Small cap funds have big results

Investors in search of higher returns have turned to smaller companies in recent months due to their robust performance, but experts warn that the sector may be ripe for a correction if the economic recovery stumbles.

Smaller companies have risen over 24 per cent in the past year, as measured by the RBS Hoare Govett Smaller Companies (HGSC) index, compared with a 9.6 per cent rise in the FTSE 100. Since the start of the year, smaller companies have outperformed the index by 6 percentage points, rising 4 per cent against a 2 per cent drop on the FTSE.

“The outperformance of the FTSE by the HGSC index is nothing short of stunning,” says Dan Nickols, head of the small and Midcap desk at Old Mutual Asset Managers. His fund rose 32.5 per cent in the year to June 2011.

Other small cap funds have also produced attractive returns over the same period. BlackRock UK Smaller Companies rose by 43 per cent, Cazenove UK Smaller Companies increased by 54 per cent, and Standard Life UK Smaller Companies is up 48 per cent.

Nickols says the rise in small cap returns has largely been driven by the “dynamism” of smaller capitalisation indices.

“[These] are constantly refreshed by a stream of IPO, M&A, promotion and demotion activity, compared to the FTSE which tends to be more static,” he says.

His fund is currently invested in companies such as Carphone Warehouse, software company Aveva, Telecity and Rightmove. “This sector is not dominated by mega-sectors or stocks, but represents a pool of less mature, more growth-orientated businesses,” he says.

Advisers say that companies in this sector tend to fare well in the period coming out of a downturn.

“Smaller companies are usually more dynamic and have greater growth potential than larger firms, which are often at the consolidation stage of their development,” says Patrick Connolly, at Chase de Vere Investments.

However, he warns that while smaller companies will outperform larger ones in good times, in bad times they tend to do worse.

“Performance of smaller companies is also more volatile and they can suffer large downturns in adverse economic environments as they are over-sold, as we witnessed in 2008,” he says.

“The illiquid nature of these stocks also pushes prices down further as investors seek security in more difficult times.”

The question on most investors’ minds is whether smaller companies funds will continue to outperform. A lot rests on the continuance of a UK recovery.

Alex Wright, manager of Fidelity’s UK Opportunities fund, believes it is still very early in the current economic recovery but thinks the current, reasonably stable environment will be enough to favour smaller companies as corporate expenditure starts to pick up.

“Increased availability of finance at low rates - not withstanding the criticism over Project Merlin missing its lending targets - will also lead to smaller companies becoming better placed,” he says.

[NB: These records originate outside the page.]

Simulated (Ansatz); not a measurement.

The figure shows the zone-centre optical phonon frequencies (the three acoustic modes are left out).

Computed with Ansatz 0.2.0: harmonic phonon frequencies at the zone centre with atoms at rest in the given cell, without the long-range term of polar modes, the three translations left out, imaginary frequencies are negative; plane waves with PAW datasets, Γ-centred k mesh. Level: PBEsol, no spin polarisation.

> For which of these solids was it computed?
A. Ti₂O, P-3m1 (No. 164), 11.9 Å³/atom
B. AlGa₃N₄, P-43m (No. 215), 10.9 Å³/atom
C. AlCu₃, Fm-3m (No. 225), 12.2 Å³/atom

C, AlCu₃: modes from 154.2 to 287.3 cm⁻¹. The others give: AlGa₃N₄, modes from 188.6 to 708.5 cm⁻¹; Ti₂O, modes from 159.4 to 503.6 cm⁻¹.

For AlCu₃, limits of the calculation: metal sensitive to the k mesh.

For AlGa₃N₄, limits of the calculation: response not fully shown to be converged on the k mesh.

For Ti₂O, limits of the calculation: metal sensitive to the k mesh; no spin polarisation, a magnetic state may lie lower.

But some advisers are less sure. “It is difficult to say whether, over the short term, UK Smaller Companies funds will continue to outperform because there has been a lot of noise about short term risks to the stock market,” says Tom Biggar, head of investments at TQ Invest.

“Sovereign default, such as Greece needing to be bailed out by the eurozone, remains a concern,” he says. “As is the impending end of the second round of QE which could mean, if history repeats itself, another drop in markets.”

Some advisers are now selling holdings in smaller company funds in favour of larger caps. “The outlook for a smooth recovery is such we currently prefer more defensive large cap companies,” says Adrian Lowcock, senior investment adviser at Bestinvest.

Advisers recommend that investors hedge their bets on a continued economic recovery by holding both larger and smaller companies, as part of a diversified investment portfolio.

“This can be a volatile sector so investors may wish to consider more defensive funds as part of their overall portfolio,” says Edward Johnson, head of discount broker Willis Owen. He suggests that the greater risk of smaller companies means that they should make up a lesser part of most portfolios.